When I was in high school, I spent a lot of my time feeling EXTREMELY awkward. I tried very hard to blend into the background, but truthfully, blending is a little hard to do when you’re six feet tall. And there was one scholastic event that always made me feel like I was sticking out like a sore thumb. What was it?? It was pep rallies.
GACK!!! The name alone gives me the shivers.
Pep rallies were supposed to be fun. Pep rallies were supposed to be a treat. Most students LOVED pep rallies. My friends adored them. But I hated pep rallies with a purple passion.

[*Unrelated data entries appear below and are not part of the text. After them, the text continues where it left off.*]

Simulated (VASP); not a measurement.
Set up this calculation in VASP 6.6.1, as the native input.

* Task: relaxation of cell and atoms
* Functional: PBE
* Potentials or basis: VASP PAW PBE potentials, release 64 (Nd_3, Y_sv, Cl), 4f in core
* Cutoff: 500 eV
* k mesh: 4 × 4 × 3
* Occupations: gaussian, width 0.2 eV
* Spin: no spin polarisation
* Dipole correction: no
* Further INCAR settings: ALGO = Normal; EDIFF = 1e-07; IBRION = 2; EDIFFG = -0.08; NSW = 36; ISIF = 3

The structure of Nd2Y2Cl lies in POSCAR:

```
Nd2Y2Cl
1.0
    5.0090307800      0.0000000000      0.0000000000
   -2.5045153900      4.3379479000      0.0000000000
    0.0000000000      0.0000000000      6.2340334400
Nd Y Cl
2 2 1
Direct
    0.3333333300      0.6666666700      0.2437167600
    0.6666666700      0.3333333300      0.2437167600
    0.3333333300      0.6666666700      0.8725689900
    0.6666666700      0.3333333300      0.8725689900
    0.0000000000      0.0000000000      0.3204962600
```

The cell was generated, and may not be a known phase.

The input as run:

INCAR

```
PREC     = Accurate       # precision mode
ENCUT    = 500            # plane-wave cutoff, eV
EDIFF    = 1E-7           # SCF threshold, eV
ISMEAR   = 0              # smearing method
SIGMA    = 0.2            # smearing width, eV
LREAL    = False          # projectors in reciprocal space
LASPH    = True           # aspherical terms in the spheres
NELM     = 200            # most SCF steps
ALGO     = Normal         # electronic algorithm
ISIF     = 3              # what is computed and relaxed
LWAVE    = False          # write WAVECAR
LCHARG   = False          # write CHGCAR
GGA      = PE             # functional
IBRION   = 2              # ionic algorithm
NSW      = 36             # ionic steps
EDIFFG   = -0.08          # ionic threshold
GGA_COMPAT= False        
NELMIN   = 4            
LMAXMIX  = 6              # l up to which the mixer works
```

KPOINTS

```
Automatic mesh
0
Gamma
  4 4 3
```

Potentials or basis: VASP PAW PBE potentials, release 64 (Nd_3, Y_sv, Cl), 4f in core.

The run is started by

That’s simple. Sometime during the pep rally, cheerleaders would inevitably dash out onto the gym floor and lead the student body in “school spirit” cheers. Most of the time, these cheers involved you rising to your feet and doing something silly. I HATED looking silly. In fact, every inch of my six-foot frame HATED looking silly. The worst cheer of all was the funky chicken dance. During the cheer, students were supposed to squat down, wiggle their legs in and out, and flap their arms like a chicken.
I used to have nightmares about the funky chicken dance.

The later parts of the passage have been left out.